Whether the 5800X3D or a 13th gen wins will depend on what's executing. A lot of games seem to be memory intensive, and the extra cache will win. A game or game phase that's very cache friendly, and isn't multi-threaded, will probably run best on the 13th gen, or possibly a Zen 4.

Also, by the way, the 5800X / X3D doesn't run especially hot in the same sense as the Intel chips. It's a hard CPU to cool because all the heat is coming from a single off-center chiplet, so there's a small hot-spot and you need good heat transport from the cooler. The total heat dissipation is considerably less than say a 13900K or even a 13700K.
The single thread is not poo, I was being nice, it's dogshit slow. My 5900X is a couple percent faster in Single Thread than the 5800X3D and my 13900K beats both of them to death in that metric. Being nearly 50% faster in Single Thread than the 5800X3D.

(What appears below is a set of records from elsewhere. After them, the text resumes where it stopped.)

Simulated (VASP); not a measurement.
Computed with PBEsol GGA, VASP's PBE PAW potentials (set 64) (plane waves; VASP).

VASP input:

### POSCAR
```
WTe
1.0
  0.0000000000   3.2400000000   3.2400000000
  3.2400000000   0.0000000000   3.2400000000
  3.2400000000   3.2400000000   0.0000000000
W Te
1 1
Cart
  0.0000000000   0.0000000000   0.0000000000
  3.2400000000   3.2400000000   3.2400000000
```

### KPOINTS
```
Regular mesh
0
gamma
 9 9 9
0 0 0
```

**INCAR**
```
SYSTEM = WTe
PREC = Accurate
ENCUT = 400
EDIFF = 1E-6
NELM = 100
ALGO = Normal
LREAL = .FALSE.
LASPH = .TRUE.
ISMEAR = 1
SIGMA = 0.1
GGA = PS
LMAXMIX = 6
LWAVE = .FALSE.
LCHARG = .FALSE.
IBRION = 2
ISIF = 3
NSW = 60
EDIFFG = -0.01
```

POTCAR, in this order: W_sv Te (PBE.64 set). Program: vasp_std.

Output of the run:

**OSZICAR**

The Cache memory is where the X3D parts shine but they only manage to pull out wins in the lower resolutions. Intel is generally better at 4K to insanely better.

The chip does run hot, that's a fact. Doesn't matter where it's coming from. It's coming from the same damn place it does on the 5600 and 5800 processors. It's not insurmountable, but it runs hot.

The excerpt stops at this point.